Book Plunge: The Story of Reality

What do I think of Greg Koukl’s book published by Zondervan? Let’s plunge into the Deeper Waters and find out.

A story is the highest mark
For the world is a story and every part of it.
And there is nothing that can touch the world,
Or any part of it,
That is not a story. — G.K. Chesterton.

I want to thank Greg Koukl for having Zondervan get in touch with me and send me a copy of his book. Greg is a fine apologist to have on our side and I enjoy his writing. I have heard him speak enough that he’s one of those writers that I can easily picture him reading the book as it were and hear his voice with it.

His writing is very persuasive and this is the big draw I think. Koukl writes in layman terminology and he is someone who you can tell he’s being as honest with you as he can be. When he talks for instance about the language of Heaven not being appealing to him, he means it. He admits this isn’t the fault of Scripture but of his sensitivities.

Koukl is trying to tell a story. It’s the story of reality. He wants you to know that this is not just a story. This isn’t some fairy tale dream. This is an accurate retelling of what the world is really like. It’s also not just the Christian’s story. This is really everyone’s story, no matter what their worldview, because reality belongs to everyone.

He goes through the parts of God, man, Jesus, cross, resurrection. This is a step by step guide, but you won’t find it filled down with hard to understand terminology. The book is entirely friendly to the layman. It would be an ideal book for small groups to use.

Koukl’s way of telling the story is as I have indicated, down to Earth. When you read a work by Koukl, it’s like you’re really there having a conversation with the author. You could easily picture that the book was written just for you. I think even if you were a non-Christian, you would not find this book threatening. Koukl doesn’t hold back and doesn’t disguise his motives. When he talks about Hell for instance, he says that some readers might think he’s trying to scare them. They’re right. He is. He doesn’t deny that.

While I liked all of this, it’s time to get to some points that I would like to see changed for future additions.

The first is that the God section was way too short. Not only that, there wasn’t really much about God in it. I agree that the atheist objection of “Who created God?” doesn’t understand God, but nowadays, people will say “If you can believe in an eternal God, why can’t I go with an eternal universe? At least we know it’s there.” I think we need to show why God is not something like this.

I also don’t think Israel was mentioned once and if it was, there was nothing in-depth about Israel. Too often in our story of the Bible, we go straight from the fall to Jesus and yet, I think all that stuff in the middle about Israel is important. I would like to see how they fit into Koukl’s telling of the story.

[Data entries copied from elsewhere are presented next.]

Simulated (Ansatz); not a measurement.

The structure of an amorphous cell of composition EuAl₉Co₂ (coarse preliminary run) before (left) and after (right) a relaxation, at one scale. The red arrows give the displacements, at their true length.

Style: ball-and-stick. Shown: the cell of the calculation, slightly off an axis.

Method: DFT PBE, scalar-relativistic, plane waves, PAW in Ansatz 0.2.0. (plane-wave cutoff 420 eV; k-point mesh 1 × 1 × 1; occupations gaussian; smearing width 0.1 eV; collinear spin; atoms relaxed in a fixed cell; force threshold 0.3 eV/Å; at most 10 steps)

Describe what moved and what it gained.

Finally, Koukl is right that in approaching the Bible, we need to think like a Middle Eastern Jew, and I think much of the book needs to also be able to have an Eastern audience in mind. When we write about the Bible, we tell the story in guilt and innocence. Jesus’s original audience and Eastern audiences today would understand it in honor and shame. I wonder if Koukl would tell the story for that people in that way also. I think it would only deepen the story.

Still, this is a great book for evangelism. Give it to a non-Christian friend and let them discuss it. Perhaps Koukl should consider a study guide for small groups to use, maybe even something downloadable from STR.

I enjoyed the book and I give it my endorsement.